City Finance Should Not Depend on Magic

Dear Winnipeg,

Recently, I’ve been seeing something I’ve been hoping for ever since I began writing about municipal finances over five years ago: a broad acknowledgement that our city does not have enough money to maintain and replace the infrastructure it owns. And this acknowledgement has come from many different sources: present and former Council members, columnists in the local paper, and even the leading lobbyist for the infrastructure industry.

It’s clear that many of the people who used to think the city had a “spending problem” have come around. Our infrastructure deficit is now $8 billion, about $2 billion worse than five years ago. After five years of record infrastructure spending, we’ve fallen further behind than ever.

Obviously, we’re not spending enough to keep up.

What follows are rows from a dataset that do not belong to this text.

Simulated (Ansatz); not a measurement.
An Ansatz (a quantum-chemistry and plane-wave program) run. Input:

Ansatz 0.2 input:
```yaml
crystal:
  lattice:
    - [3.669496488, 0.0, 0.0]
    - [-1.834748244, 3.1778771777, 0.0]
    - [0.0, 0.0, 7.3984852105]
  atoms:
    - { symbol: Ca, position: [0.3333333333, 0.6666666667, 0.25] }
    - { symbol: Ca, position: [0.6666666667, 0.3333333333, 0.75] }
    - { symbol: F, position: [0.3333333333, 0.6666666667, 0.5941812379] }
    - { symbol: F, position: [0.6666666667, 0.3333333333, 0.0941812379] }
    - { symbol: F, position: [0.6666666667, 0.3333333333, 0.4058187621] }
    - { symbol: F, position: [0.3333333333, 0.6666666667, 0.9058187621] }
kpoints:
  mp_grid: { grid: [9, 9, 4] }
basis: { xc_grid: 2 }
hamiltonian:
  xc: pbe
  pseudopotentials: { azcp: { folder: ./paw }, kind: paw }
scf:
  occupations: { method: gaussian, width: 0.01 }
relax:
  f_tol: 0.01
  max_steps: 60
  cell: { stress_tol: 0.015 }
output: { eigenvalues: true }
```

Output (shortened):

Unfortunately, many have simply moved over to the “revenue problem” camp. Intent on finding more money, they’re now proposing all sorts of wacky schemes to avoid having to change anything about the current approach to infrastructure investment.

That’s why I actually guffawed when I heard an interview with CBC’s Marcy Markusa a few months ago, speaking with Enid Slack, Director of the Institute on Municipal Finance and Governance at The Munk School of Global Affairs and Public Policy at the University of Toronto, about how cities can bring in more revenue.

[Maybe it wasn’t exactly a guffaw… it could have been a chortle, or maybe a snicker? In any case, I definitely LOL’d.]

Marcy: Have you heard of any unique scenarios where they are keeping property taxes at a certain level, but they’ve found some other ways to generate revenues that might be sort of on the edge of being new?
Enid: (laughs) You mean magic? I don’t think that’s happening.

— January 19th, 2024 interview on CBC Radio

Magic! It’s a solid choice of words, because only in a world of magic does “more money” even exist. If you live in that world of magic, the Sorting Hat will put you into one of four camps.

Slytherites would like for cities to have additional powers of taxation, like a municipal income or sales tax. By creating new income streams, a city would have more income to fund its responsibilities.

Hufflepuffers believe it’s time for a redistribution of responsibilities between cities, provinces and the federal government. By taking away municipal responsibilities, more money remains on the table to fund what is left.

Ravenclawnigonians have a razor-sharp focus on the operating budget, expecting the solution to budget woes lies in finding the right ratio of tax increase or service cut.

Gryffindorinos think that building large-scale infrastructure projects to induce economic growth will give us the money we need in the future.

Maybe you identify strongly with one of these houses, and look derisively upon the others. Maybe you find yourself identifying with more than one of these houses at the same time.

Regardless of which you fit into, please remember that these houses exist in the world of magic. In real life, there isn’t enough money to fund what we’ve built, so none of those approaches works. “How do we get more money?” is asking the wrong question.

Here in the real world, we non-mathemagicians recognize that there are no magic sevens (or any other number), which means giving additional taxation powers to the City won’t help. The truth is, there’s actually nothing preventing council from raising property taxes when the economy grows. And if we can’t afford a property tax increase, how will we magically afford a new sales or income tax? Sorry, Slytherites.

And it doesn’t matter whether the City, the Province or the Feds is collecting it, because all tax dollars ultimately come from one place: our pocket. So even if the Province or the Feds take over some responsibilities, they’ll also have to cut services or raise taxes, on us, to pay for it. A bigger slice of an already too-small pie is no help at all. Nice try, Hufflepuffers.

So what, just raise taxes already, say the Ravenclawnigonians. Go as high as we need to, then cut services for the balance. No big deal. Except until we bother to ask how much, that is. Winnipeg’s infrastructure deficit over the next 10 years is calculated to be $8 Billion, or $800 million per year. That’s more than the City collects in property taxes every year. We’re going to need a lot more money.

But it’s not like there’s an extra $800 million dollars a year sloshing around in the economy just waiting to be taxed. In fact, it seems like the opposite, since the Province recently cut the gas tax because pickup truck owners couldn’t afford to buy butter.

Here’s where the Gryffindorinos chime in to suggest we should build a new road, or expand an existing one, in order to “grow the economy” to provide the taxable funds to meet our current budget needs. But what we built in the past didn’t accomplish that. And suggesting that we need more new growth to pay for the old growth is literally the mechanism for a Ponzi scheme.

The reality is the City could just raise the funds it needs using the tools it already has, from property taxes, which is, incidentally, the appropriate place to raise that money.

After all, cities provide critical live-sustaining services to residents: clean drinking water, sanitation, public safety, etc. And such critical services need a stable source of funds to ensure they are never disrupted.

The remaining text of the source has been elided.